Epic saga tugs heartstrings
Shashi Deshpande's latest novel, Moving On, is complex, turbulent and engrossing.
Moving On
Shashi Deshpande
Penguin
2004
Fiction
Pages: 360
Price: Rs 450
ISBN: 0670057819
Hardback

In my high school years, in the days of rose-tinted glasses, the bookworm buzz in the girls’ common room used to be “This is my 39th or 59th or 101st Mills & Boon”. Today, I have a confession to make: Moving On is my first Shashi Deshpande. I am told that she’s written books like That Long Silence, Small Remedies and The Dark Holds No Terror, all of which were critically acclaimed.
I’m not surprised. And I’m pretty sure that I am going to move on to reading her other offerings soon enough.
Getting back to , it is the story of Jiji, or Manjira, a search “that’s always doomed to failure” but that’s alright because “the search is the thing”. It begins with her finding “Baba’s diary” a few days after he’s died and what begins as a journey to “getting to know her parents” ends with self-actualisation and new beginnings.
But it’s not about tired old truths and metaphysics and clichés — what bind the book together are the turn of events that are as sharp as hair-pin bends, the time-lines that are distinctly blurred, and the catastrophes and the “magic moments” that seem to pop out of the woodwork.
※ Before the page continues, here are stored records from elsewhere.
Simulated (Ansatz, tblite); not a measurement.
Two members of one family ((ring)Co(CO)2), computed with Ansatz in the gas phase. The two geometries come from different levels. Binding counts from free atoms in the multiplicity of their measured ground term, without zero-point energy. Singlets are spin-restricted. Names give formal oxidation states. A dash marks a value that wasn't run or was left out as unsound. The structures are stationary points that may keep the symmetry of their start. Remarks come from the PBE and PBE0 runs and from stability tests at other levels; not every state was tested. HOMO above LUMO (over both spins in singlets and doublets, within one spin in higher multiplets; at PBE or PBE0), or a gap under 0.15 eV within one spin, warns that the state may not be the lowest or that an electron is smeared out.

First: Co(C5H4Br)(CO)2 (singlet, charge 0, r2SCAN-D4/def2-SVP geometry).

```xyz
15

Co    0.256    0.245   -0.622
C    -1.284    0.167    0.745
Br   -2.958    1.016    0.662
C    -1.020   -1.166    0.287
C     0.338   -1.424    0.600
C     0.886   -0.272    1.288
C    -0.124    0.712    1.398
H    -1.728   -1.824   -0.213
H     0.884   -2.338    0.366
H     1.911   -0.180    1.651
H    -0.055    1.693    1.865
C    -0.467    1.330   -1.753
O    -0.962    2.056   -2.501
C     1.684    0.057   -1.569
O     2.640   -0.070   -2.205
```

The narrative is trenchant, turbulent like shards of water crashing on quiet beaches: the dark and unplumbed depths to which Jiji loses Shyam, who taught her how the “places we live in are not just shells we inhabit; they become part us…”; then, there is the “entire expanse” of the sea, which reveals to us that the “magic moment comes to all of us; the secret is to recognise it when it comes, to hold on to the revelation”, because, otherwise, it’s going to recede into nothingness.